Yet, Scripture is equally stunned by the action of God in making us in his image. The passage says he breathed into us his breath making us a living soul. So we are unique and distinct from the rest of nature but that distinction is not our achievement. It is God’s. I am the image of God to those around me.

Yes, I am special not because of my accomplishments and abilities but because of God’s character stamped onto my being. Reflecting God to this world, giving his love to those around me is the highest the most superb thing I will ever do.

The writer of Psalm 8 seems to reflect this tension between dirt and the divine when he says:
what are mortals that you should think of us, mere humans that you should care for us?
For you made us only a little lower than God, and you crowned us with glory and honor.

Yes, it is wonderful and humbling to be human.
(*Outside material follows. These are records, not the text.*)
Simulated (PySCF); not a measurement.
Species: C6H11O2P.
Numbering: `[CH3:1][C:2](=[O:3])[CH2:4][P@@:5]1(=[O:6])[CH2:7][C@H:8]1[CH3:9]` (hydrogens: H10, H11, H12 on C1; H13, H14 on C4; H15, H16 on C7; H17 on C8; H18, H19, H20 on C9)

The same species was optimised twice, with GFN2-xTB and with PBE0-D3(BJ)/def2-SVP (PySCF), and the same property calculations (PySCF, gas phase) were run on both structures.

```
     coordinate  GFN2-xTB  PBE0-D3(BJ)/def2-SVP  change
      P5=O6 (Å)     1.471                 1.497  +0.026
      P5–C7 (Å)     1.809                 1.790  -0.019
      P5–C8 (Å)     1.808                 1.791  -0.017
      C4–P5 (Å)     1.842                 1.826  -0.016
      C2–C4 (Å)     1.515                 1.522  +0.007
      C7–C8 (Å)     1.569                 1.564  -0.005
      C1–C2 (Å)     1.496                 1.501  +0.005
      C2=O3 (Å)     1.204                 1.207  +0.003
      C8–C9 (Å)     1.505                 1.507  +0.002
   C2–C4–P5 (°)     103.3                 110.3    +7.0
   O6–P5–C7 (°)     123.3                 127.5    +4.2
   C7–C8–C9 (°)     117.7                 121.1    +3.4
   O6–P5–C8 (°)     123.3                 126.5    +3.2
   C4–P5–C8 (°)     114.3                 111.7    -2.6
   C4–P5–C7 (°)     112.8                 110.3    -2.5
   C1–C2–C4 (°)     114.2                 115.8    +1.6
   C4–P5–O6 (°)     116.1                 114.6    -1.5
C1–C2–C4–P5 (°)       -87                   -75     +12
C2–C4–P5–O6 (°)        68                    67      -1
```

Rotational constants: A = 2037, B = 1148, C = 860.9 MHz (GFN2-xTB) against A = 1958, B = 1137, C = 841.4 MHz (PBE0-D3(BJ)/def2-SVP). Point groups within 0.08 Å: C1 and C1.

So as I continue in my walk I embrace the dirt-ness of my humanity. My footsteps are washed away as quickly as I leave them in the sand. I can’t do everything. I can’t be everything. I can’t be everywhere or respond to everything. Life is coming at me too fast to respond. I am racing down the freeway so fast that I couldn’t slow down to catch the next exit even if I wanted to. I almost thought I was God. But only he is everywhere at once, all-powerful and all-knowing. There is a God, and it is not me. As for me? Today I’m just human.